I'm reading Radford M. Neal's paper Annealed Importance Sampling here .
In Section $3$, titled Accuracy of importance sampling estimates, page $7$, there is an equality I do not understand. Supposing we have a random variable $x$, a function $a$ of $x$, where $x$ has density proportional to $f(x)$. Sampling from another distribution, the importance sampling estimate $\bar{a}$ for $\mathbb{E}_f[a]$, based on points $x^{(i)}$ drawn independently from the density proportional to $g(x)$ is given by
$$ \bar{a} = \sum_{i=1}^{N} w^{(i)} a(x^{(i)}) / \sum_{i=1}^{N} w^{(i)} = N^{-1} \sum_{i=1}^{N} w^{(i)} a(x^{(i)}) / N^{-1}\sum_{i=1}^{N} w^{(i)}$$
where $w^{(i)} = \frac{f(x^{(i)})}{g(x^{(i)})}$ are the importance weights.

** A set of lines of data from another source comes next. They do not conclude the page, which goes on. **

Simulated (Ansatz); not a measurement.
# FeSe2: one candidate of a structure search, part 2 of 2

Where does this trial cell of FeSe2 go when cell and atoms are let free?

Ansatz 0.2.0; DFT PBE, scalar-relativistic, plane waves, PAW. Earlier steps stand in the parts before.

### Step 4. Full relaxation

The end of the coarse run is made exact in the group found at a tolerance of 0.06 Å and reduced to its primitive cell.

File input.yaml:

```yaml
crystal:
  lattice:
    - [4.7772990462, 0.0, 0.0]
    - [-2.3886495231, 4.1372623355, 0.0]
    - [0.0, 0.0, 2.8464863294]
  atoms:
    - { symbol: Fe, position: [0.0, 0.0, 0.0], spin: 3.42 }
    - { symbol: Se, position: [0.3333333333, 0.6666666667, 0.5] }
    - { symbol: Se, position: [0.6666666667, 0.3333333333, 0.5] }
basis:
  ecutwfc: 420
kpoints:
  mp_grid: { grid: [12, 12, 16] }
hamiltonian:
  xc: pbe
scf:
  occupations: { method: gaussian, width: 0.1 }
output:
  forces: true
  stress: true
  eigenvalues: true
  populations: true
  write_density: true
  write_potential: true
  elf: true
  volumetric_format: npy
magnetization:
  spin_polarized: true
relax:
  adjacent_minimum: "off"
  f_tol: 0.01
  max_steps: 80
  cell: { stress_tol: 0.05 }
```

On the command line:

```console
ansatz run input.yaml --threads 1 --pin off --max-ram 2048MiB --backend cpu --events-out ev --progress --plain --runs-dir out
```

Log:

Summarizing for conciseness, an estimate, equation $15$, by $$ Var_g(\bar{a}) \approx N^{-1} \mathbb E_g [(w^{(i)}(a(x^{(i)}-\mathbb{E}_f(a))^2]/\mathbb{E}[w^{(i)})]^2$$ The author then writes
When $w^{(i)}$ and $a(x^{(i)})$ are independent under $g$, equation $15$ (the above), simplifies to $$ Var_g(\bar{a}) \approx N^{-1} \mathbb E_g [(w^{(i)})^{2}] \mathbb{E}_g[(a(x^{(i)}-\mathbb{E}_f(a))^2]/\mathbb{E}_g[w^{(i)})]^2$$ $$ = N^{-1} [1+ Var_g[w^{(i)}/\mathbb{E}_g(w^{(i)})]]Var_f[a(x^{(i)})]$$
where the last step uses the following: $$Var_f[a(x^{(i)}] = \mathbb{E}_f[(a(x^{(i)})-\mathbb{E}_f(a))^2] = \mathbb{E}_g[w^{(i)}(a(x^{(i)})-\mathbb{E}_f(a))^2]/\mathbb{E}_g[w^{(i)}]$$ $$ = \mathbb{E}_g[(a(x^{(i)})-\mathbb{E}_f(a))^2]$$
This last equation is fine, but I'm confused by the $[1+ Var_g[w^{(i)}/\mathbb{E}_g(w^{(i)})]$ term, which must equal $\mathbb E_g [(w^{(i)})^2] /\mathbb{E}_g[w^{(i)})]^2$ (I think).
Examining the latter, we have
$$\mathbb E_g [(w^{(i)})^{2}] /\mathbb{E}_g[w^{(i)}]^2 = \frac{\sum_{x \in X} \frac{f(x)^2}{g(x)^2} g(x)}{(\sum_{x \in X}\frac{f(x)}{g(x)}g(x))^2}$$
It's not obvious for me how to proceed, any insights appreciated.
I'll write $w^{(i)}=w$ to make the notation easier to read, and $\mathbb{E}_g = \mathbb{E}$, then as you suggest the term is:
\begin{align*} \frac{\mathbb{E} (w^2)}{[\mathbb{E}(w)]^2} &= \frac{\mathbb{E} (w^2)-[\mathbb{E}(w)]^2 + [\mathbb{E}(w)]^2}{[\mathbb{E}(w)]^2}\\ &= \frac{\text{Var}(w) + [\mathbb{E}(w)]^2}{[\mathbb{E}(w)]^2}\\ &= \frac{\text{Var}(w)}{[\mathbb{E}(w)]^2}+1\\ &= \text{Var} \left ( \frac{w}{\mathbb{E}(w)}\right )+1 \end{align*} since $\mathbb{E}(w)$ is a constant.